After having talked about the geologic time scale, I ask for two volunteers from the class to hold a rope that is 50 feet long. I say that one end is the beginning of the Earth (4.6 billion years ago), and the other is today. I then give out 16 clothes pins and ask various students to put a cloths pin on the 'time line' at various 'geologic events'. Throughout the activity I have a quiz going on where the students calculate percentages of Earth History for major geologic events, and compare it to their own ages. On their time scale, the dinosaurs died only about two 'months' ago! The exercise is very effective at letting them get a sense of how long geologic time is, and how 'recently' some major geologic events happened when you consider a time scale that is the age of the earth.

Context

Audience:

Skills and concepts that students must have mastered:

Ability to calculate percentages.

How the activity is situated in the course:

Taught along with radiometric age dating and learning about sequencing geologic events.

Goals

Content/concepts goals for this activity:

Immensity of Geologic Time.
The order of major geologic events.
The 'bunching up' of geologic history in 'recent' geologic time.

Geologic skills:

Higher order thinking skills goals for this activity:

Other skills goals for this activity:

Quantitative skills, by comparing Earth history to their own ages.

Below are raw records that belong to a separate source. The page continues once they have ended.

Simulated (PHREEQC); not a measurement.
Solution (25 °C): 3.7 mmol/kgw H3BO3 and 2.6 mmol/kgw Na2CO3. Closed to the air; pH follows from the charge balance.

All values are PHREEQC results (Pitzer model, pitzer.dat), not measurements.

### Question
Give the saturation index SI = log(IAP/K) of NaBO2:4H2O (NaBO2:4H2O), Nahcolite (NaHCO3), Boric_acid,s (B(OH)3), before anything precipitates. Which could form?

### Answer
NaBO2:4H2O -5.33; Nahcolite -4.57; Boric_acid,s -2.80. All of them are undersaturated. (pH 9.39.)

Description of the activity/assignment

After having talked about the geologic time scale (Precambrian: prior to 570 Ma; Paleozoic: 570-245 Ma; Mesozoic: 245-65 Ma; Cenozoic: 65 Ma - Present), I ask for two volunteers from the class to hold a rope that is 50 feet long. I say that one end is the beginning of the Earth (4.6 billion years ago), and the other is today. I then give out 16 clothes pins and ask various students to put a cloths pin on the 'time line' at various 'geologic events'. For example, I ask them to put one where the dinosaurs died out (end of the Mesozoic). They almost invariably put it much too old (65 Ma is less than 2% of Earth history!). Then I ask them to put one on their birthday (they now laugh). Then I ask them to put one where we think hominoids (humans) evolved (~3-4 Ma), and they realize that we have not been here very long geologically. Then I ask them to put one at the end of the Precambrian, where life took off in terms of the numbers of species, etc. They are amazed that this only represents less than 15% of Earth history. Throughout the activity I have a quiz going on where the students calculate percentages of Earth History for major geologic events, and compare it to their own ages. On their time scale, the dinosaurs died only about two 'months' ago! The exercise is very effective at letting them get a sense of how long geologic time is, and how 'recently' some major geologic events happened when you consider a time scale that is the age of the earth.

Evaluation

Key is designing questions that address student understanding of the lenght of geologic history, and the 'recentness' of major events (extinction of the dinosaurs, etc.) in geologic history.

Same questions in exams on same material, in classes with and without activity, that address geologic time.

Logistics

50 foot length of rope.
3x5 cards with numbers, names of geologic events, and ages.
Clothes pins for attaching card to rope.

Make sure rope will fit across front of class.